I decided to separate from my alcoholic husband. This is something I have been thinking about for some time but finally I got at the end of the rope and know I can't go on like this anymore.
Many things happened over the summer and I told him it is over.
On the 7th of September he finally got the message and agreed to separate but things have been very messy indeed and he is not taking it well.

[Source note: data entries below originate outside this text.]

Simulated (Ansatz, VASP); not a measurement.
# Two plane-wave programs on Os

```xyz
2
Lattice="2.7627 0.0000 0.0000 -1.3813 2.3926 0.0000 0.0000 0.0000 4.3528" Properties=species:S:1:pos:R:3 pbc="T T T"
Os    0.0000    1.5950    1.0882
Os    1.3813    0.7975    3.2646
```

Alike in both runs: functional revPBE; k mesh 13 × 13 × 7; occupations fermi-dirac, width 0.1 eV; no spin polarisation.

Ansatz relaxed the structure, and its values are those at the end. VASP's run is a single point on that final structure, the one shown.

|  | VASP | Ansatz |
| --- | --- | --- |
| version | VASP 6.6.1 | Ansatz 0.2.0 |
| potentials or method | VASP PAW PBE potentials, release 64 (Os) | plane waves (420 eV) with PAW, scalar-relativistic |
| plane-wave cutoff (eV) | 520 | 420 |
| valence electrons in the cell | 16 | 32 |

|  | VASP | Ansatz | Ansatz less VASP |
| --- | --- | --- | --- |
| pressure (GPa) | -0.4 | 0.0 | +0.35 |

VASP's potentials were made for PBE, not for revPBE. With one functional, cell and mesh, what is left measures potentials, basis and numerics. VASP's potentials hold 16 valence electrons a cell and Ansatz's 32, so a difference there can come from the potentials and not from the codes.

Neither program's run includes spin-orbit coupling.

So since the 7th he is acting awkwardly, unstable and unpleasant towards me. Saying things to me in front of my daughter, saying bad things to her about me, packing his staff and turning the house upside down but not moving or deciding what he is going to do, therefore I am unable to move out of the house too. As you can imagine, my daughter is really upset, worried, confused and she is not doing well at school, she can't concentrate for lessons or homework and she is having problems with friends in and out of the school. Her behaviour is getting really bad and she is now at times talking to me the way her dad does, in a aggressive abusive manner, saying things that she doesn't really mean and blaming me for the whole break up.
So I am thinking of getting emotional support/counselling for her. I can not go private, so is there a way I can get it on the NHS? What is the best way to do so, going to the GP first or contacting SS myself?
I have 2 police reports as I have called the police twice over the years due to my H's behaviour so I have a letter from SS offering support should I need.
I am going to see the GP anyway, for my anxiety due to my H's behaviour so should I take the opportunity to talk about DD or just ring SS myself?
My worry is that SS will take her away. But I can prove we are trying to work out a way to separate.
I am getting advice from shelter, women's aid, the council, CAB etc...
I have an appointment with a solicitor next week.
I am willing to go to temporary accommodation if needed. I can't rent privately at the moment.
I am willing to stay in the flat IF my H's decide to move...everything just been slow because he is not communicating properly and rationally with me, keeps changing his mind regarding his own housing situation and keeps asking for time to figure t all out. I also work in two jobs which makes very difficult to take time off and resolve everything all by myself at once.